Robert Campbell’s execution would be first in US since an inmate writhed and gasped in Oklahoma death chamber

Attorneys for a condemned killer facing execution in Texas this week are demanding that his capital punishment be halted because he risks an ordeal like the one an Oklahoma inmate went through when his lethal injection was botched last month.

Robert Campbell would be the first person executed in the United States since Clayton Lockett writhed and gasped in the death chamber, then died of an apparent heart attack after Oklahoma prison officials aborted his execution following the failure of an intravenous line carrying the deadly drugs.

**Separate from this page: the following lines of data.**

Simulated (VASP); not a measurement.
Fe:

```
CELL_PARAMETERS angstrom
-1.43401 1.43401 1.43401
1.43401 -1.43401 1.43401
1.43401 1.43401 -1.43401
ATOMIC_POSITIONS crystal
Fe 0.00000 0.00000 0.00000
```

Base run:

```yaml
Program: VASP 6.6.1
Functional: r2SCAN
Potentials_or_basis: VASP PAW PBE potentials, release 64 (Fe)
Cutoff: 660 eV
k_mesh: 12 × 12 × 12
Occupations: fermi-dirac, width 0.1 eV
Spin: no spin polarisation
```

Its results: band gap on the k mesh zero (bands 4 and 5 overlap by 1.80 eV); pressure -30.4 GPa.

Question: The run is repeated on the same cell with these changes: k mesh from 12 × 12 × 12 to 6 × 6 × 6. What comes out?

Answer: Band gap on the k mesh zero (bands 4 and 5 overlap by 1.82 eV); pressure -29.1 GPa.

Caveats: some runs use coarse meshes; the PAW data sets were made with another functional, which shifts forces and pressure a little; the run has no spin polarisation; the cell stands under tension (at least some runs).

Campbell’s lawyers argued Monday in a plea to a federal appeals court that his “Eighth Amendment rights can only be protected if he is provided the information required to ensure a humane, nontorturous execution.” The Eighth Amendment to the U.S. Constitution forbids cruel and unusual punishment.

In an interview with The New York Times, one of Campbell’s lawyers, Maurie Levin, said the Oklahoma case was instructive for her client. Although Lockett’s execution apparently was not botched due to the chemicals used, both Texas and Oklahoma have recently come under scrutiny over the drugs used in the process.

“Texas doesn’t have some kind of magic touch. There’s nothing that says we can’t trust Oklahoma, but we can trust Texas,” Levin said, noting that both states have refused to publicly reveal the composition of their death penalty chemical mixtures.

The risks are “exponentially greater when executions are carried out in secret,” she said.

Campbell's request for a stay was previously rejected by a federal judge, Keith P. Ellison, in an appeal last Friday — but that judge said his hands were tied by the decisions of other courts, and he urged a federal appeals court considering Monday's appeal to weigh the developments in Oklahoma.

In his decision, Ellison of the U.S. District Court for the Southern District of Texas said “the horrific narrative of Oklahoma’s botched execution of Clayton Lockett on April 29, 2014 requires sober reflection on the manner in which this nation administers the ultimate punishment.”

While Ellison said he was not in a position to issue an injunction on the execution, he urged the Fifth Court of Appeals to “reconsider its jurisprudence that seems to shield crucial elements of the execution process from open inquiry.”

Like several other states, Texas has refused to identify the source of its execution drug, citing possible threats of violence to the supplier if it is disclosed. Texas uses a single drug, pentobarbital, while Oklahoma used a three-drug combination.

Questions about execution procedures have drawn renewed attention from defense attorneys and death penalty opponents in recent months as states have been forced to scramble to find new sources of execution drugs. Several drug makers, including many based in Europe, have refused to sell drugs for use in executions.

The issue surfaced in Texas — the U.S. state that has most frequently used the death penalty — when it replenished its execution drug stock in late March. But the U.S. Supreme Court rejected appeals that focused on secrecy surrounding the drug supplier's name, and three Texas inmates have been executed since then.

The secrecy surrounding the chemicals has escalated the national debate on capital punishment in recent months, but it appeared to be other parts of the procedure that led to problems in Lockett’s case.

Oklahoma officials tried for 51 minutes to find a vein, for the needle administering the execution drugs, in Lockett's arms and feet. They eventually inserted the IV into one in his groin. That vein collapsed, and because the dislodged line was under a sheet the problem was not detected until 21 minutes after the execution began, according to a report from the state's prison chief.

Another vein was not usable, and the state did not have another dose of lethal drugs nearby, so the execution was stopped — but Lockett died about 10 minutes later. The autopsy report will take two to three months to complete.

Campbell is set to be executed for the 1991 slaying of a Houston woman, Alexandra Rendon, who was abducted while putting gas into her car and then robbed, raped and shot. Campbell was 18 at the time and on parole after serving four months of a five-year sentence for robbery.

His lawyers also have other appeals in the courts, arguing that his execution should be halted because he is mentally impaired and that legal help he received at his trial and in earlier stages of appeals was deficient.

If executed on Tuesday, Campbell would become the 21st person to be killed by capital punishment in the U.S. in 2014.